The housing market is one of the key sectors in the economy. When housing booms, many segments of the economy are pulled along. But this sector is now slowing.
Are we in for a new housing market meltdown? Probably not, but that doesn't mean the future of the housing market is bright. Factors are in place that imply housing has entered a new phase that will not be as strong as in previous cycles.
Housing has peaked. Since spring, housing starts and new and existing home sales have trended downward. Home prices, which had been surging, are now rising more slowly and in some cases are declining from 2017 levels.
A variety of factors have created the deceleration, the biggest being the decline in affordability.
There are three segments of affordability: income, housing price, and mortgage costs. All have been moving in ways that have made it more difficult to buy a house.
In many parts of the country, prices have risen sharply. With mortgage rates increasing, the monthly cost of a mortgage has surged. Unfortunately, income growth has not grown fast enough to offset the higher costs.
When you combine higher monthly payments with limited income, you get a market that had to weaken.
But it isn't just affordability that is weighing on the housing sector. Demographics are playing a major role, as well.
When considering housing demand, cost is just one factor. The potential size of the market has to be taken into account. With housing, it's how many people/families might be interested in buying a home.
The key, then, to housing sales is attracting younger buyers — millennials — into the market.
And there's the rub. When it comes to home ownership, millennials are behaving markedly differently than previous generations.
According to a study by the Urban Institute, in 2015 only about 37 percent of those in the age group 25 to 34 own homes. In comparison, 45.4 percent of GenXers, when they were that age, lived in their own unit, while Baby Boomers had an ownership rate of 45 percent.
The gap in ownership rates has been created by both preferences and financial factors.
The so-called American dream of homeownership is not as much a priority for millennials. While their parents aspired to buy their own home, millennials have an attitude of "been there, lived that." They have other dreams and they prefer to spend their money on other things, especially technology.
They are also forming households later. The marriage rate for younger individuals has dropped precipitously — from 52 percent in 1990 to 37 percent in 2015, according to the same Urban Institute study. That leads to more groups living together in rental properties and a lowered need for individual housing.
Millennials are also under financial pressure. Disposable income growth has been minimal during their working years and that has led to low, if any, savings.
Down payments are a major hurdle. As long as incomes grow slowly and preferences for non-shelter-related products remains high, the savings rate will stay depressed.

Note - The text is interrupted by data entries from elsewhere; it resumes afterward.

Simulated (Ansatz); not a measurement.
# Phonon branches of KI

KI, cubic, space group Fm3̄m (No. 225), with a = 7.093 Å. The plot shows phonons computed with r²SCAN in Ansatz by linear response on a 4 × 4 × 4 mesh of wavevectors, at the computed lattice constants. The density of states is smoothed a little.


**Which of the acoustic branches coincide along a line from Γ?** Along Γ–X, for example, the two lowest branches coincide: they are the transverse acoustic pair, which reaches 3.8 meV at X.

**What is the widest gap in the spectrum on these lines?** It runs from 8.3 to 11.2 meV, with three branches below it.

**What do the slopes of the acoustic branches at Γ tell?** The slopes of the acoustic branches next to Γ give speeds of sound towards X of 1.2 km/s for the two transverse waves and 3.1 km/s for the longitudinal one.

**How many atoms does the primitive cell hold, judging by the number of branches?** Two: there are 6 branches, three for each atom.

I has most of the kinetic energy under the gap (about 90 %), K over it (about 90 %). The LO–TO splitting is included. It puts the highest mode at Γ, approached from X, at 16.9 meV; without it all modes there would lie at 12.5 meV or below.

Finally, millennials are saddled by school loans. While other debt can be discharged through bankruptcy, it is extremely difficult to do so using the standard bankruptcy rules. And defaulting or underpaying can lead to even greater debt burdens. Millennials can wind up in a student-loan repayment trap that could lock them out of home ownership for an extended period.
While millennials should eventually move more extensively into home ownership, it could be a while before they do so. For the next few years, the potential demand for homes will be lower than would be expected, given the demographics.
There is good news and bad news in the reduced millennial involvement in the housing market.
Consider the current situation. While the housing market is cooling, sales and starts never soared. Thus, the good news is that the economy is not facing a housing bubble. Yes, there may be metro areas where prices climbed too high, but with sales and construction at moderate levels, the economic impact of a slowdown should not be great.
On the other hand, as long as millennials show disdain for home ownership, builders will be operating in a lessened demand environment. They will need to adjust to that lowered sales pace.